WOD Spotlight: 130118
Box Jump 20 (24/20ins)
Single Unders 100 (feet together or alternating)
--GO ALL OUT--
If time is less than 12:00 = 10 Burpees
If time is greater than 12:00 = 40 Burpees
So, you walk into the box and the first thing you do is stare at the whiteboard. You study the movements, the repetitions. How many rounds? How much is it going to suck? And then, once you've assessed the WOD, your eyes move to the numbers. You find the people who are fast. You find the people whose times or loads are often close to yours, and you make decisions. Sally made 6 rounds, so you take 7 chips. Or Frank deadlifted 300lbs, you're going for 305.
But what happens when you walk in and there is tape covering the previous sessions' numbers? How do you decide what your own performance, intensity, should look like?
Additionally, you notice there is another incentive: cash out burpees -- but you only have to do 10 if you can get your time under 12 minutes. But wait... you can't gauge whether or not you'll be able to actually manage the WOD in under 12 minutes, because you can't see what Becky did (because if Becky didn't get in under 12, then you sure as heck won't be able to...)

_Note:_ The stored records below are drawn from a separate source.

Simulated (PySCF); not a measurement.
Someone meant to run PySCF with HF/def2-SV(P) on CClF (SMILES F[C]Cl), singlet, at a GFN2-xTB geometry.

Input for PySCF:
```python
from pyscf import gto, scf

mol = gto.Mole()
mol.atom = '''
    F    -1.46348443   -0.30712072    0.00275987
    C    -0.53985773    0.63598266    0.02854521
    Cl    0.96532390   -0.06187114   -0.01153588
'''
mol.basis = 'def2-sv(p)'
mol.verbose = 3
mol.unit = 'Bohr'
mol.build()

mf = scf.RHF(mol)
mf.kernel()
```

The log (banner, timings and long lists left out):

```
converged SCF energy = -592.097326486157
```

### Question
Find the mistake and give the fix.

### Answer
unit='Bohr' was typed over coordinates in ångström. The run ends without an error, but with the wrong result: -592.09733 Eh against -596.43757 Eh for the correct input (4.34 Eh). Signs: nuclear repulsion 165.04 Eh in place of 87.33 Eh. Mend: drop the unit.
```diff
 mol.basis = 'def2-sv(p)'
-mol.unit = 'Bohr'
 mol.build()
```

This was last Friday's WOD. Full of uncertainty and complexity, and with the added expectation that you should GO ALL OUT. Each athlete, without the knowledge of other athletes' performances, had a different approach. Some decided that, because there would be no way at all they could finish in under 12, they'd be doing 40 burpees no matter what. Others worked so hard they surprised themselves, either with a 500M row PR or by completing each round of box jumps unbroken.
It's useful at times to push ourselves past what we think we should be able to do; sometimes we need to measure our own intensity with metrics other than the performance of others. Sometimes we need to just go. all. out.
Patty, Eric, Mike M, and Joe T rock the rowers in the 11:30 session.